God gave the woman to the man to be his "helper" (Heb='ezer; Gen 2:18) - not a role of inferiority or servitude, but an exalted role like that filled by God himself, who in Exodus 18:4 is called our "Helper" ('Ezer). Indeed, the original design for the woman with the man is that of co-equality:
When everything still was good in God's creation, the man and the woman, thrilled by the discovery of their mutual humanity, were fully equal. They both mirrored the image of God; they both were honored by God with the gift of responsibility for the earth. With singing hearts, they lived in harmony with God, with each other, and with the rest of creation" (p272).
Sadly, their disobedience changed everything. The image of God in their co-humanity was splintered as the relationship between woman and man was shattered and "the world is still reeling from that terrible, cosmic disaster" (p273). And though it is typically understood that this disaster brought alienation between God and humans, it is less well understood that it also brought alienation between humans, particularly between men and women.

In the New Testament, male-female alienation is seen principally as conflict instead of cooperation. In defending their self-interest in this conflict, men tend to dominate, while women tend to manipulate. Both approaches express the twin sins of pride and independence. Thus the New Testament solution is restoration and reconciliation, which stand at the heart of the gospel (Col 1:15-20):
The broken body and shed blood of Jesus restores the broken image to wholeness; what was lost in Eden is recovered by his life, death, and resurrection. Because of Jesus, it is possible for humans to be reconciled to God and to each other, male and female, and to live in the awareness of what God means by good through the strength of the indwelling Spirit of God.... In the new era inaugurated by Jesus, man and women, rather than being at war for the dominant position, are restored to the position of equality that constituted their life before the fall (pp 274-5).

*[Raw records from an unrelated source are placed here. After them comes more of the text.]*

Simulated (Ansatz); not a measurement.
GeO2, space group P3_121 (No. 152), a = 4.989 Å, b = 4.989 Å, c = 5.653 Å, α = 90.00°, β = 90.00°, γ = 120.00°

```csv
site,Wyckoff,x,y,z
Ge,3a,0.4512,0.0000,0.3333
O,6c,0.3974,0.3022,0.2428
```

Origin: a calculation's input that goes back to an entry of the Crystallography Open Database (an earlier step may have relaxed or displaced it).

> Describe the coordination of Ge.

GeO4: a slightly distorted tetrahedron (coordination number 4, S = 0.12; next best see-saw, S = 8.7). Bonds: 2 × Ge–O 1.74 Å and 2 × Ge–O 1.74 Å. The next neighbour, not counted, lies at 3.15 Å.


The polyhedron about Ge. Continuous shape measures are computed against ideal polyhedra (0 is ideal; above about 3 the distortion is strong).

In Christ, men and women are set free to be "equal to" one another in order that they may be "for" each other as God originally intended. According to Jesus, the appropriate metaphor for this is being a servant of one another, rather than lord (Mat 20:25-28). Indeed, the way Jesus treated women was an indication of this restored equality within the kingdom of God. Sadly, this was not practiced by the early church for long. This was largely because the church embraced the deprecation of women as practiced by surrounding peoples.

But the church is called to live in this present age out of the truth of the image of God, revitalized by the breath of God, the Holy Spirit. History shows that when it does so, men and women begin to relate more as equals. This is seen in the New Testament record, and in church renewal movements since. For example, there was a significant move toward female ordination during the American Great Awakening of the 18th century in the northeastern United States. Breathe on us breath of God!